UK - Equity markets will have to rise by 40% to clear the aggregate pension deficit from the FTSE350 companies, new research shows.
The study – carried out for Axa Investment Managers by corporate adviser Barrie and Hibbert – shows the average FTSE250 scheme to be only 75% funded compared with 82% for FTSE100 companies.
The research estimates the total pensions deficit among FTSE350 firms at £75bn at the end of November – down from £135bn earlier this year.
But Axa Investment Managers and Barrie and Hibbert stressed there was still a “long way to go” to clear these deficits.
The report – New Solutions for Pension Fund Risks – claimed one-third of falls in deficits was due to increases in interest rates and the remainder to the rally in the equity markets.
Barrie and Hibbert director Andrew Barrie said: “There is a growing understanding that interest rates have as big a role to play as the equities market.”
Barrie and Hibbert calculated that a two percentage point rise in interest rates would put the FTSE350 aggregate deficit back in surplus – equivalent to a 40% rise in the equity market.

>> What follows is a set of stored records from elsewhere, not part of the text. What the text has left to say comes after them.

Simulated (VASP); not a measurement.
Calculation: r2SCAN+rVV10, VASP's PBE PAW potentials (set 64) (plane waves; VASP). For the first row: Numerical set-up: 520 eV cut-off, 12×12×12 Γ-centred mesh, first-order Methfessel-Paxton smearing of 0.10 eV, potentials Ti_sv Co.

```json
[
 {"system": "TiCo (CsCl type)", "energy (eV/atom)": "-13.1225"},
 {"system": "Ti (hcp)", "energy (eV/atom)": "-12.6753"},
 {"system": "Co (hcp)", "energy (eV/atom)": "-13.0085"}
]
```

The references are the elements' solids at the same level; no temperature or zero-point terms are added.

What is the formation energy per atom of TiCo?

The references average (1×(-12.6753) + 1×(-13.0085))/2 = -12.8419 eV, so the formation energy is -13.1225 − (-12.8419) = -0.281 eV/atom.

To put 90% of all pension plans back in surplus, the firms said interest rates would have to rise by 4% – equivalent to a 100% rise in the equity market.
Only 12% of funds had increased their equity exposure in the year to November 26 despite rallies in the stock markets.
Barrie added that there had been a “gradual move” from peer group benchmarks to customised investment strategy.
The survey also found more than a third of final salary schemes in the FTSE350 were closed to new members.